This process can be broken into two actions:

  • Thinking – Identifying the necessary information, recalling its source, and mentally organizing it as a cohesive unit.
  • Doing – Finding and retrieving the required windows and tabs, scanning open ones, and fetching others via search, mouse, and keyboard.

Both thinking and doing rely on limited cognitive resources that must be repeatedly drawn upon throughout the day. Work can only begin once users mentally construct and manually assemble the information landscape on their desktop.

These insights form the central philosophy behind OpenWorkspace®: Insights and research into How we think on the desktop expressed here and in future posts are rooted in foundational cognitive research, including the Information Processing Model (Atkinson & Shiffrin, 1968), the Working Memory Model (Baddeley & Hitch, 1974), and Dual Coding Theory (Paivio, 1986), with measures of what we do on the desktop established by models like the GOMS (Goals, Operators, Methods, and Selection) and the Keystroke-Level Model (KLM). These frameworks explain the cognitive and physical steps users take to complete tasks.

The Information Processing Model suggests that as we go about our day, we momentarily process stimuli—deciding whether to discard them or give them attention.

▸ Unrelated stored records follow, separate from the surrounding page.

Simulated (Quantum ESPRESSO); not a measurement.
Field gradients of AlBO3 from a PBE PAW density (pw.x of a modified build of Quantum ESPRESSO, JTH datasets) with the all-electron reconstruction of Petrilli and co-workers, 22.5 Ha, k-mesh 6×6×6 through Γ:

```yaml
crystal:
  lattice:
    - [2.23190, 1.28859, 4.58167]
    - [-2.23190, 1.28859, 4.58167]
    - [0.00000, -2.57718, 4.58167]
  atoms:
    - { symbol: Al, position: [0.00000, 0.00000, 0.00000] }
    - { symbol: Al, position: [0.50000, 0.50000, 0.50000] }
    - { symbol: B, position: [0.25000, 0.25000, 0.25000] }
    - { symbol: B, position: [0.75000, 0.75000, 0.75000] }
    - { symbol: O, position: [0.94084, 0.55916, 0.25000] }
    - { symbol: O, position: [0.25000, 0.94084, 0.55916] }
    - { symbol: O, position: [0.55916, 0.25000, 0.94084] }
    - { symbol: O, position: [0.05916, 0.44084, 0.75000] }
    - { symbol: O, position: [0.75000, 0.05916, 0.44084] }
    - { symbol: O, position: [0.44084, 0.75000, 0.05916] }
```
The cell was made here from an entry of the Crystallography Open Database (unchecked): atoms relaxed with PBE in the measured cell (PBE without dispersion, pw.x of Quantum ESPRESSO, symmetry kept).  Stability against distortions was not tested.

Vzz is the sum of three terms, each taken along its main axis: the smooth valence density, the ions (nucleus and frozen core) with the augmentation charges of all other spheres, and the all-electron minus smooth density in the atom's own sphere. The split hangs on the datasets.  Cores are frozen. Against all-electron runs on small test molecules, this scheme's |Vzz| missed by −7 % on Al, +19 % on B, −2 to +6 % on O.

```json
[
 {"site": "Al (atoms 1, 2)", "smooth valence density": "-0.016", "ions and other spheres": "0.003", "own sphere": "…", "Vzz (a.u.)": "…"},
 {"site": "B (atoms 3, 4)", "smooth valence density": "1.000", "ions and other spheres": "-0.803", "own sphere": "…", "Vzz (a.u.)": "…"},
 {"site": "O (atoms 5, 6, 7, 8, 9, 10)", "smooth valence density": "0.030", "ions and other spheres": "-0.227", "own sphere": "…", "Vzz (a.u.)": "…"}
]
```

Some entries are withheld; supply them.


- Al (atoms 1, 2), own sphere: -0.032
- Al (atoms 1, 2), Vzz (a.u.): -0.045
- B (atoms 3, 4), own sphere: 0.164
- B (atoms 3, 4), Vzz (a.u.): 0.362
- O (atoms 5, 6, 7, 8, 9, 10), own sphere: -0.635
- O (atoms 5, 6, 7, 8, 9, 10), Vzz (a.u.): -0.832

On the desktop, this plays out when we see a calendar event or hear a reminder. Within seconds, we either dismiss it or transfer it to working memory for further action. If the call requires no preparation, the reminder is ignored until it resurfaces. If preparation is needed, working memory constructs a mental model—perhaps visualizing the attendee’s LinkedIn profile to recall relevant details.

In working memory, the user actively builds this mental model by retrieving related information from long-term memory, refining it until a complete picture emerges. This process continues until the desktop reflects the task at hand—mentally and literally.

Once the call is complete, working memory encodes the updated mental model for future retrieval. Only then can it be discarded, freeing up cognitive resources for the next task.

The Memex that Never Was (And What We Got Instead)

How today's desktop falls short of realizing an early vision of the peak desktop experience®.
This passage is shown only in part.